The SQL Server 2019 query optimizer has a new trick available to improve the performance of large aggregations. The new exploration abilities are encoded in two new closely-related optimizer rules:
GbAggSplitToRanges
SelOnGbAggSplitToRanges
The extended event query_optimizer_batch_mode_agg_split
is provided to track when this new optimization is considered. The description of this event is:
Occurs when the query optimizer detects batch mode aggregation is likely to spill and tries to split it into multiple smaller aggregations.
Other than that, this new feature hasn’t been documented yet. This article is intended to help fill that gap.
Overview
Given single large aggregate like:
SELECT column_name, COUNT_BIG(*)
FROM column_store_table
GROUP BY column_name;
If the optimizer detects that the aggregate is likely to spill:
…it splits the input into multiple disjoint ranges.
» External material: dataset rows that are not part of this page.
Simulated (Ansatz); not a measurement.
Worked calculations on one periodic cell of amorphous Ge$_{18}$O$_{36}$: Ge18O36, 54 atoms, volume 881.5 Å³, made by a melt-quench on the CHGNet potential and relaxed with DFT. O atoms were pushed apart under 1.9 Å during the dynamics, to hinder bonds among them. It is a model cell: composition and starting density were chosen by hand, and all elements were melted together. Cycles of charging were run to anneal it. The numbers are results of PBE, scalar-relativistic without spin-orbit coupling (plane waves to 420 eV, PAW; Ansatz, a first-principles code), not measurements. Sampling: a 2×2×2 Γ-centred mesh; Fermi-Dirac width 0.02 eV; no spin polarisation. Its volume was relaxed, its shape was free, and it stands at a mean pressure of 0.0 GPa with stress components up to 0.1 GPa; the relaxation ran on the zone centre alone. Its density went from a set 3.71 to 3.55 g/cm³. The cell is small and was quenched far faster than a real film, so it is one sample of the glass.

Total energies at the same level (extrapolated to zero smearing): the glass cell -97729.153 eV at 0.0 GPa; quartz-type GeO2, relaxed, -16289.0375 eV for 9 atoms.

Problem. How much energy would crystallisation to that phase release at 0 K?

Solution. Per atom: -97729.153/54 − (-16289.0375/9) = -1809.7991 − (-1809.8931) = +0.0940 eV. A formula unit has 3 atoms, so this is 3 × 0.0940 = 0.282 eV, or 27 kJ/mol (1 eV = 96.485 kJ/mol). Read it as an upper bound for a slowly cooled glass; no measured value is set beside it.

The optimizer doesn’t write T-SQL, but if it did, the alternative generated might look as if the query had been written like this:
-- Range 1
SELECT column_name, COUNT_BIG(*)
FROM column_store_table
WHERE column_name < @boundary1
GROUP BY column_name
UNION ALL
-- Range 2
SELECT column_name, COUNT_BIG(*)
FROM column_store_table
WHERE column_name >= @boundary1
AND column_name < @boundary2
GROUP BY column_name
UNION ALL
-- Range 3
SELECT column_name, COUNT_BIG(*)
FROM column_store_table
WHERE column_name >= @boundary2
AND column_name < @boundary3
GROUP BY column_name
UNION ALL
-- Range 3
SELECT column_name, COUNT_BIG(*)
FROM column_store_table
WHERE column_name >= @boundary3
GROUP BY column_name;
An execution plan using split aggregates may look like this:
Splitting the aggregate using disjoint ranges guarantees the same results as the original, but requires less memory.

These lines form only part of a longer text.